The European Court of Human Rights has ruled against Italy in its long battle to maintain a family tradition requiring children of married couples to take the father's surname only.
The court sided with an Italian couple who had fought for 13 years to have their children bear the mother's maiden name, rather than the father's last name, the BBC reports.
The ruling finds the existing Italian law to be patriarchal, discriminatory and an infringement of individual rights. Judges ordered Italy to change the law, which dates back to the Roman era.
The case began in 1999, when the couple were refused permission to give their daughter the mother's maiden name.
Alessandra Cusan and Luigi Fazzo appealed against the decision, arguing that there was no provision in Italian law which prevented Maddalena from having the maternal surname.
But the court dismissed the appeal on the basis that the rule "corresponded to a principle rooted in social consciousness and in Italian history".

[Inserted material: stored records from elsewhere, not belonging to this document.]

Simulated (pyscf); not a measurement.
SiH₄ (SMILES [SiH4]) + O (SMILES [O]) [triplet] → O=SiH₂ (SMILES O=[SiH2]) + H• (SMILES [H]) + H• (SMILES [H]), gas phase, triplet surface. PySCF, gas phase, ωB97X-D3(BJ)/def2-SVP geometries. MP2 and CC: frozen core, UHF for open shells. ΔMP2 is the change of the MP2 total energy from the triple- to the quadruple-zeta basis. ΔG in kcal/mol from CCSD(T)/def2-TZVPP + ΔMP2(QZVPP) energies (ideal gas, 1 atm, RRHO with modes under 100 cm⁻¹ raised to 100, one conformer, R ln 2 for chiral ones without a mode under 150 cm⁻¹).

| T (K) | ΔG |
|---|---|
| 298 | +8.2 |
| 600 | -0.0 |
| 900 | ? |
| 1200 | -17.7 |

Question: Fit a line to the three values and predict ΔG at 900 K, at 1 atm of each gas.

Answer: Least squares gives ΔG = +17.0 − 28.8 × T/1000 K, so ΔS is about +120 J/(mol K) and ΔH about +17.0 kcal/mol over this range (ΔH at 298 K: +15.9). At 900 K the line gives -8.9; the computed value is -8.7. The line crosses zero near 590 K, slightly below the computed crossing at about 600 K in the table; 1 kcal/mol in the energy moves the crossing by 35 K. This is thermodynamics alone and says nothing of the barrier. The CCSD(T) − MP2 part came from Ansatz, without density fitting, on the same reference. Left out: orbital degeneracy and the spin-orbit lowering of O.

The couple won a minor victory in 2012, when authorities in the city of Milan allowed Maddalena to be called Fazzo Cusan. However, last year the couple decided to took the case to the human rights court in the French city of Strasbourg.
On Tuesday, the ECHR ruled that Italy's law was incompatible with the principle of gender equality enshrined in Italy's modern constitution. The tribunal called the practice "excessively rigid".
Rome will have to change its legislation to comply with the ruling, unless it lodges an appeal with a higher chamber of the European court within three months.